Moody’s Investors Services sheds light on the outlook for PEMEX and its role in Mexico’s energy landscape. The firm underscores that as long as PEMEX receives federal financial support, its credit rating will continue to be supported by the government. However, at a time where Mexico’s spending budget faces scrutiny, PEMEX appears as a liability for already strained public collection and compromised public finances.
The biggest risk, regarding Mexico’s energy strategies, identified by Lourdes Melgar, Research Affiliate, MIT Center for Collective Intelligence, is not recognizing the urgency of the energy transition and tackling climate change. “It is an enormous political and social challenge and it is also a financial issue,” said Melgar.
According to Adrián Garza, Vice President and Sr. Credit Officer, Moody's Investors Service, the country also needs to make great investments in infrastructure to face rising energy demand. Out of 192 transmission projects included in the 2015-2022 PRODESEN, only 9 have come to completion. However, CFE announced recently that it is investing US$750 million to expand the National Transmission Network (RNT) in the northwest, north and western regions of the country.
Roxana Muñoz, Vice President and Senior Analyst, Moody’s Investors Service, explains that federal backup mitigates the risk that PEMEX represents, but it will need large amounts of capital in the upcoming years. She also highlighted the continuous tax break PEMEX receives through the reduction of the Right to Shared Profit (DUC). Furthermore, Muñoz also mentioned that PEMEX’s CAPEX investment has continued to decrease, which poses a risk due to declining production and capital resources the company receives and needs.

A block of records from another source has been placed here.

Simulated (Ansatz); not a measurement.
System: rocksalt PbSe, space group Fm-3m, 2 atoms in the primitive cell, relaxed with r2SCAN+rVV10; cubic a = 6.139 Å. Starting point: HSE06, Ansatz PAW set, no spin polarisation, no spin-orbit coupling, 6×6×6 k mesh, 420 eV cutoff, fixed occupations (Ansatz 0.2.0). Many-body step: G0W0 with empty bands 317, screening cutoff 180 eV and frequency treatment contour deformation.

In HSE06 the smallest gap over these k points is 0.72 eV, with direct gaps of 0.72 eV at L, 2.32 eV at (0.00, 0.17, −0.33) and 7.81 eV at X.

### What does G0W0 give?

According to Moody’s, PEMEX investments have not had a meaningful impact compared to the needs of the company and mentioned that its refining business continues to be unprofitable. The NOC also faces risks related to its ESG goals. Flaring is an issue that could hinder access to more financing, which the company has sought out to mitigate its debt.
With the upcoming elections, the NOC faces greater uncertainty. In a scenario where PEMEX continues with the path it is currently on, further decline in production is a great risk as that is its most profitable business. However, this budget has a 32% decrease for next year, which includes production, maintenance and exploration, which could further strain production. In relation to oil prices, Muñoz emphasized that higher oil prices do not necessarily equate to improved finances, as they influence both income and costs.